More than 60 civil society leaders including MPs, climate experts, faith leaders and local councillors have signed an open letter accusing pensions and financial inclusion minister Guy Opperman of backing continued investment in fossil fuels.
Writing in The Telegraph earlier this month, Opperman argued investors with environmental concerns should hold onto their stocks in oil and gas companies so they can "nudge, cajole or vote firms towards lower-carbon business practices".
The minister has since sought to clarify his position, arguing that divestment "should be part of a strategic approach to managing pension schemes' exposure to risk, rather than something to be used by default" but that "forcing pension schemes to divest and sell their assets to others would be self-defeating and counterproductive".
But his comments have triggered a fierce backlash from divestment campaigners. Prominent voices including Green party MP and former leader Caroline Lucas, former Archbiship of Canterbury Rowan Williams and climate scientist Kevin Anderson from the Tyndall Centre for Climate Change Research signed an open letter criticising Opperman for ignoring the "clear moral, scientific and financial arguments for fossil fuel divestment".

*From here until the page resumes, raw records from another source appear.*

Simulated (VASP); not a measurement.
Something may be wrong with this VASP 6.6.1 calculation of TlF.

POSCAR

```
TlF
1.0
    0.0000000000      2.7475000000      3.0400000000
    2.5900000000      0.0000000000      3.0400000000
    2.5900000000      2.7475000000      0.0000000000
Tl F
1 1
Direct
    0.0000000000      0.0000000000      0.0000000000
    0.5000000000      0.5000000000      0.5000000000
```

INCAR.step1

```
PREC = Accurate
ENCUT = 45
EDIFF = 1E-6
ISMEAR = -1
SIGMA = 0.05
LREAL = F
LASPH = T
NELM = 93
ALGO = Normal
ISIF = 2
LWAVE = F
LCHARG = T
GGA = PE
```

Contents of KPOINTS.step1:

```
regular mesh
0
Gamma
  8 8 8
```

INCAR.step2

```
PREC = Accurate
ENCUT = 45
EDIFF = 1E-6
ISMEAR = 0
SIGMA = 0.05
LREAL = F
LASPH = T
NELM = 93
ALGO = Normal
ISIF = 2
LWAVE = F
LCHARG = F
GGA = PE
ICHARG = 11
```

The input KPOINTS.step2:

"Despite clear evidence that we need to leave fossil fuels in the ground, companies such as Shell and Exxon are planning to significantly expand fossil fuel extraction by 2030," the letter states. "For every £1 invested by fossil fuel majors, over 95p ends up in further expansion of oil and gas reserves that are incompatible with a net zero trajectory," it adds, drawing on research by the Carbon Disclosure Project (CDP).
Opperman had originally argued that rather than exert pressure through divestment, investors should practice "constructive engagement" with fossil fuel companies. But the signatories of today's letter, which also include Mark Campanale - founder of the influencial Carbon Tracker think tank - said such tactics were misguided, adding that divestment can help protect people's pensions from being lumbered with investments in stranded fossil fuel assets as the world transitions to a low carbon economy.
"Mr Opperman's assertion that collaboration through investor engagement can turn fossil fuel majors into low-carbon companies is not borne out by evidence," the letter states. "Investor pressure has never reshaped any company's core business and cannot transform an entire sector of powerful multinationals."
Current government guidance to pension fund trustees acknowledges divestment as an appropriate strategy for those wishing to take action to tackle climate change.
And today Nest, one of the UK's biggest auto-enrolment pension funds, announced a fossil fuel divestment timeline as part of plans to move towards a net-zero investment portfolio by 2050. The pension scheme aims to fully divest from companies involved in thermal coal, oil sands, and Arctic drilling by 2025.
In Westminster, meanwhile, 360 serving and former cross-party MPs have so far backed phasing out fossil fuel investments from the Parliamentary Pension Fund, including Labour leader Sir Keir Starmer, Department for Environment, Food and Rural Affairs minister Rebecca Pow and Committee on Climate Change chairman Lord Deben.
Responding to today's criticism, however, Opperman reiterated the government's commitment to achieving its 2050 net zero goal. "We cannot do this alone and expect companies and pension funds to join us in being part of the change to net zero," he added. "Our 2019 changes to regulations on environmental, social and governance issues are changing the way pension funds and asset managers operate. Forcing pension schemes to divest and sell their assets to others would be self-defeating and counterproductive."